Three forms of investing in real estate that don’t require the outright purchase of a property, or offer a unique twist on ownership, are becoming increasingly popular.
Rentvesting is an option increasingly favoured by young buyers, who buy and rent-out one property in a market they can afford, and then rent a different property in the area they want to live.
First home buyers and investors are also early entrants in a new disruptive trend called “fragmented property ownership”, in which you own a percentage of property under title, which you can sell at any time.
A third strategy focuses on real estate investment trusts, known as REITs, which operate like a shares portfolio that is managed by a professional organisation and can be traded on the stock market.
Here, we dig a little deeper into each option:
Rentvesting
The concept of “rentvesting” is simple – buy what you can afford, and rent where you want to live.
This breaks the traditional approach of buying a property and living in it.
If you have a good job but insufficient equity and cash-flow to buy property in areas such as a CBD or inner-city, rentvesting is a great play.
The key benefit is receiving rent from tenants living in your newly purchased property, which helps you meet the mortgage payments. However, there are capital gains tax implications from being a landlord, so seek advice from a financial adviser.
You should also regard rentvesting as a long-term strategy as capital gains can take a few years to realise. Properties bought as an investment option are also not likely to be suitable for a first home buyer grant.
Fragmented Property Ownership
Thanks to start-ups such as Bricklet, it is now possible to purchase a slice of a property that is co-owned with others.
You could own one-tenth of a house with nine others, for example – and that means you don’t have to sink hundreds of thousands of dollars into a single building to be a property investor.

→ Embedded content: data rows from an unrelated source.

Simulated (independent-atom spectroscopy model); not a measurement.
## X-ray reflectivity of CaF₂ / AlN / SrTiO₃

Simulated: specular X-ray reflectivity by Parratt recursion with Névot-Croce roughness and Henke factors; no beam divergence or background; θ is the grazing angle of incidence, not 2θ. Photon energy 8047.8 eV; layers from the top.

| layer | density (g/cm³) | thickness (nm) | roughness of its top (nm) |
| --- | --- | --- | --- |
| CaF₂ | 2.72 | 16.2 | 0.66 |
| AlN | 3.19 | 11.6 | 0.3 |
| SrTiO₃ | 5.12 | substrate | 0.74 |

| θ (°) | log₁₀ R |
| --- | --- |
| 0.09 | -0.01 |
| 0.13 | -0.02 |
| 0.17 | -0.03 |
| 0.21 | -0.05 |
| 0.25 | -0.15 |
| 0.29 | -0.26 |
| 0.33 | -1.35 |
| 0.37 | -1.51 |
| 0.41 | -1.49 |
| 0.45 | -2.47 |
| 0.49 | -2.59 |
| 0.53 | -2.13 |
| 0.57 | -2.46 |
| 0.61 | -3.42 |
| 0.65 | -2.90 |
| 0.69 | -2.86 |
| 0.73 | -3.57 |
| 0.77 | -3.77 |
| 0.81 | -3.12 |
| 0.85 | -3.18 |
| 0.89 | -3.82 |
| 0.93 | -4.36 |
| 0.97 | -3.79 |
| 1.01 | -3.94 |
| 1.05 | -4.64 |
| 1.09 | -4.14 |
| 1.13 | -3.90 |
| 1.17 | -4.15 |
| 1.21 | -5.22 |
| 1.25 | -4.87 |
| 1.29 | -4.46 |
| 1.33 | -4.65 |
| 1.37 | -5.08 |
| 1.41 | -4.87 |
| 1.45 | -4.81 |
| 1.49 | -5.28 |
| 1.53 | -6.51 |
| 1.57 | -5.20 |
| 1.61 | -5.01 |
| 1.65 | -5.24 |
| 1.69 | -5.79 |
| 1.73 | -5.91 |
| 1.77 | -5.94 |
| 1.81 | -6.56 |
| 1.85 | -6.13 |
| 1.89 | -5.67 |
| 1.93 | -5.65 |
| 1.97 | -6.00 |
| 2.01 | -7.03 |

Smart investors are laying bets across the residential and commercial sectors by purchasing fragments of properties in areas that they believe will experience the fastest rising prices.
Fragmented ownership is proving popular with Self-Managed Super Funds, where a diversity of investments, fiscal stability and liquidity are important.
Blockchain underpins the transaction process, so participants in this fledgling market can buy and sell their slices of property ownership online. Investors in fragmented properties may also receive their share of rental returns.
Real Estate Investment Trusts
These trusts consist of a pool of money from multiple investors that focuses on commercial properties, such as hotels, malls, offices and apartment buildings.
The most common type of trust is known as an Equity REIT. These buy and then lease properties, just as a landlord might. Many of these funds specialise in a specific type of property, such as hotels. They attract investors because of their expertise in a particular segment of a market.
The second type of trust is a Mortgage REIT, which loans money to property owners for either mortgages or mortgage-backed securities. Instead of earning income from rent or lease payments, these trusts generate income from interest paid on their loans.
Investments in both types of trust can be traded on the stock market, and they can pay dividends as a result of annual profits, thus giving their investors a revenue stream.